- The minutes from the Fed’s July meeting released Wednesday showed officials agreed on the need to dial back the pace of rate increases at some point, but what that point is, is less clear.
- Against this backdrop of uncertainty with respect to policy, gold headed for the first weekly decline in five weeks and bullion is trading near a two-week low.
Spot gold fell around 2.6% this week amid an ongoing discussion on whether the U.S. Federal Reserve will shift to less aggressive rate hikes, dampening demand for inflation hedges which bullion is typically viewed as.
The minutes from the Fed’s July meeting released Wednesday showed officials agreed on the need to dial back the pace of rate increases at some point, but what that point is, is less clear.
Fed minutes revealed that policymakers held divergent views, with St. Louis’s James Bullard urging another 75 basis-point move while Kansas City’s Esther George struck a more cautious tone, saying the case for rate rises remains strong but the pace is up for debate.

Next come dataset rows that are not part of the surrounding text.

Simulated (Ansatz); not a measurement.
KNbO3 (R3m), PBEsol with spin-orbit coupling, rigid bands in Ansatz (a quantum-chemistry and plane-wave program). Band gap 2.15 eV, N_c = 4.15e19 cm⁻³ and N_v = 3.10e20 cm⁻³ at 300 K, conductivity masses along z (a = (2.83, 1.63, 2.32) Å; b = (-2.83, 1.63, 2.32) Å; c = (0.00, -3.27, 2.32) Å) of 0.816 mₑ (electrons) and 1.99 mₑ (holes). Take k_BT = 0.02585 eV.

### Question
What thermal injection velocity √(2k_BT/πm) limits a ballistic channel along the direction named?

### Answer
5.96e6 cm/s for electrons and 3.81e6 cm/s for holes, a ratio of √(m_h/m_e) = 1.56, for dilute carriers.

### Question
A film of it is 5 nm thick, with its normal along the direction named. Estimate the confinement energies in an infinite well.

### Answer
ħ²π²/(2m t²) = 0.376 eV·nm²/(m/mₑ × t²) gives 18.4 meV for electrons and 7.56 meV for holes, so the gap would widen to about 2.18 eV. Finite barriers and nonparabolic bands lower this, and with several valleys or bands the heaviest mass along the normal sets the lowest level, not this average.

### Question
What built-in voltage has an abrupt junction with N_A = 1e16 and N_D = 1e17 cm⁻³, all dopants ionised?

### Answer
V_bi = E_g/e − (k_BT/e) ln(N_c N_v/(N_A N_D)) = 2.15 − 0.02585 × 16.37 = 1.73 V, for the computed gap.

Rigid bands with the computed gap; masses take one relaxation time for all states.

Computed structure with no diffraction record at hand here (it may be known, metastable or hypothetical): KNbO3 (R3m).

Lastest data showed that the U.S. labor market is still healthy with jobless claims falling for the first time in three weeks leaving the door open for the Fed to continue hiking aggressively which weighs on non-interest bearing bullion.
Against this backdrop of uncertainty with respect to policy, gold headed for the first weekly decline in five weeks and bullion is trading near a two-week low.
Gold has so far underperformed for this year, despite long-held beliefs that the precious metal is an effective hedge against inflation.